5 Mayıs 2010 Çarşamba

LIMITS OF CONTROL(2009)



Jim Jarmusch's latest is a hard film to defend. There's little pretention of character or dramatic arc, just some mytical stereotypes in search of a storyline. It's his most surreal, dream-like film. While the sturcture follows that of his earlier "Broken Flowers"(lonenly voyager, rituatalistic stops along the way, objects full of unrealized symbolic potential...etc), there's little narrative drive. Whereas Bill Murray was looking for something(outer and/or inner), Isaach De Bankolé's path is shaped by outside forces. He is a hired hitman, an idealized professional who has no personal emotions. He doesn't search anything. He follows his clues, glances around silently, meditates and enjoys his two espressos in separate cups(as one critic noted, never a double espresso!). Meanwhile, the world around him is as active/surreal as it can be, populated by quirky characters and philosophies. Everything is both meaningful and meaningless, from the birds that suddenly fly from the roofs, the paintings at the museum, to the coded meassages that come in a peculiar matchbox. It's up to our character to give meaning and decode these messages. While Jarmusch leaves us struggling with these issues, our hitman walks trough all this like some kind of a Zen master, contemplative but never to be detracted by any complications.
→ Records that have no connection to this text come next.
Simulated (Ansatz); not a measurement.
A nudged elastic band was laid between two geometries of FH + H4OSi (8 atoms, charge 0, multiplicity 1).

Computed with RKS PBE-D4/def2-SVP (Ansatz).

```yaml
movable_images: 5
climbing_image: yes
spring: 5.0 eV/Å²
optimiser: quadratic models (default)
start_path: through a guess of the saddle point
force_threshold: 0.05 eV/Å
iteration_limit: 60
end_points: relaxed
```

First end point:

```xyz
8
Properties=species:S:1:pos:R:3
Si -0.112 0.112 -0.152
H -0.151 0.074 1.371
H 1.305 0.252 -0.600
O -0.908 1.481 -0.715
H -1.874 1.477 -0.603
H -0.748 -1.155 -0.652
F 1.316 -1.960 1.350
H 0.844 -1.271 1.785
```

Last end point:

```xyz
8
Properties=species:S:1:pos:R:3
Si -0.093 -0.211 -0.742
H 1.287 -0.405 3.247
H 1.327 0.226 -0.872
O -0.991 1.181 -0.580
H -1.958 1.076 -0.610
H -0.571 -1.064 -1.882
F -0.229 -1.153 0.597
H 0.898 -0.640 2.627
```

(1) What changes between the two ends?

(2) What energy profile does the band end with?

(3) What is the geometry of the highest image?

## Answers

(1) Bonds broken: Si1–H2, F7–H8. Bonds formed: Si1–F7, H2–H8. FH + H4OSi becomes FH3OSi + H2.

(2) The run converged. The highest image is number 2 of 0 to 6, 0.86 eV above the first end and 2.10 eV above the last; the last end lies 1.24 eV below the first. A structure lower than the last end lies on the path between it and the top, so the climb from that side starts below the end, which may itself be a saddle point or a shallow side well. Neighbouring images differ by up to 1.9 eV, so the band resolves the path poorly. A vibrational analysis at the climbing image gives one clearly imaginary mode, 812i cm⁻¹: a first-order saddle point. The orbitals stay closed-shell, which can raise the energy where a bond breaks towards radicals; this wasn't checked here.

The ending is a symbolic death, but it's handled in a true professional/Zen master spirit. Here's the final stop of the journey, the moment our hitman is about to accomplish his goal, and yet, it's just another stop along the way: No sentimentalism, no climactic impact. The scene is anti-Hollywood both in terms of narration and its view of life. After all, as the film elegantly implies, there are no final destinations but ony new beginnings.